Jupiter's Great Red Spot Is Shrinking, Telescope Confirms
Jupiter's trademark Great Red Spot apparently isn't so great anymore.
The swirling anti-cyclonic storm, which is still much larger than the Earth, was recently measured by the National Aeronautics and Space Administration at its smallest size ever recorded.
Observations taken by NASA's Hubble Space Telescope confirm the Great Red Spot now is approximately 10,250 miles across, Amy Simon of NASA's Goddard Space Flight Center in Greenbelt, Maryland, said in a news release.
In comparison, scientific analyses dating as far back as the late 1800s determined the storm was as large as 25,500 miles on its long axis, while NASA's Voyager 1 and Voyager 2 flybys of Jupiter in 1979 measured it to be approximately 14,500 miles across.
A Hubble image captured in 1995 showed the long axis of the spot stretching a smaller 13,020 miles across and then a 2009 image revealed the spot at only an estimated 11,130 miles across.
Then, starting two years ago, amateur observations detected an increase in the rate at which the spot is shrinking: by 580 miles per year and changing shape from an oval to a circle.
"In our new observations it is apparent very small eddies are feeding into the storm," said Simon. "We hypothesized these may be responsible for the accelerated change by altering the internal dynamics and energy of the Great Red Spot."

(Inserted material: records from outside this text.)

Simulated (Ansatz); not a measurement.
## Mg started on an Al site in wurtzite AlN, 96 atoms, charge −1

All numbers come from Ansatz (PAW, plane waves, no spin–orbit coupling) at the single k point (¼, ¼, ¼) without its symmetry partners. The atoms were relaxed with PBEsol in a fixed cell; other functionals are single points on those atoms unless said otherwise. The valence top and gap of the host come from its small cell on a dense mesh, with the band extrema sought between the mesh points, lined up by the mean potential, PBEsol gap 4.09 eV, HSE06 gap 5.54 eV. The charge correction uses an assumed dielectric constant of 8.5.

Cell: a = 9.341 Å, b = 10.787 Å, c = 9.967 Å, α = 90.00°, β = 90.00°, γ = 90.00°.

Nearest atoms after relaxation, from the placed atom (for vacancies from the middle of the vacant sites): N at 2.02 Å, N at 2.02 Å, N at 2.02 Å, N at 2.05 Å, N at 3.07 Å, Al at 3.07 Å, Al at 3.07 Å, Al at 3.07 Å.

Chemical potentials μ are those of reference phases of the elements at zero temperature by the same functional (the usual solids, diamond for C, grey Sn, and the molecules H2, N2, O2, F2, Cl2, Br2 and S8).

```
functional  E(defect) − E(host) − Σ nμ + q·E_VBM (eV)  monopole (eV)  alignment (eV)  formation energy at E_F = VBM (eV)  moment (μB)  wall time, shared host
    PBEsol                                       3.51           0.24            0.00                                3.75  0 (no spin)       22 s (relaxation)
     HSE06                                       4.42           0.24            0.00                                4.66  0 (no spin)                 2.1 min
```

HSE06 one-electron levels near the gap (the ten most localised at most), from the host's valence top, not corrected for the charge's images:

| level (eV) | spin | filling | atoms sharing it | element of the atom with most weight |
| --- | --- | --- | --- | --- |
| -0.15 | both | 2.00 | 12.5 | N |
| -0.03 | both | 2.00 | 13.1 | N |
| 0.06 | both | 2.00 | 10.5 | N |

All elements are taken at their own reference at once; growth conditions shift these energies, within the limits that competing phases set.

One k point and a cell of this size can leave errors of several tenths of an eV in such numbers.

Simon said she and a team of fellow researchers plan to study the motions of the storm's small eddies and internal dynamics to determine whether those eddies are feeding or sapping the momentum of the vortex, and leading to the yet-to-be explained atmospheric downsizing.
Managed by the Goddard Flight Center, the Hubble Space Telescope is a cooperative project between NASA and the European Space Agency.
Operated for NASA by the Association of Universities for Research in Astronomy, Inc., in Washington, D.C., the Space Telescope Science Institute in Baltimore conducts Hubble science operations.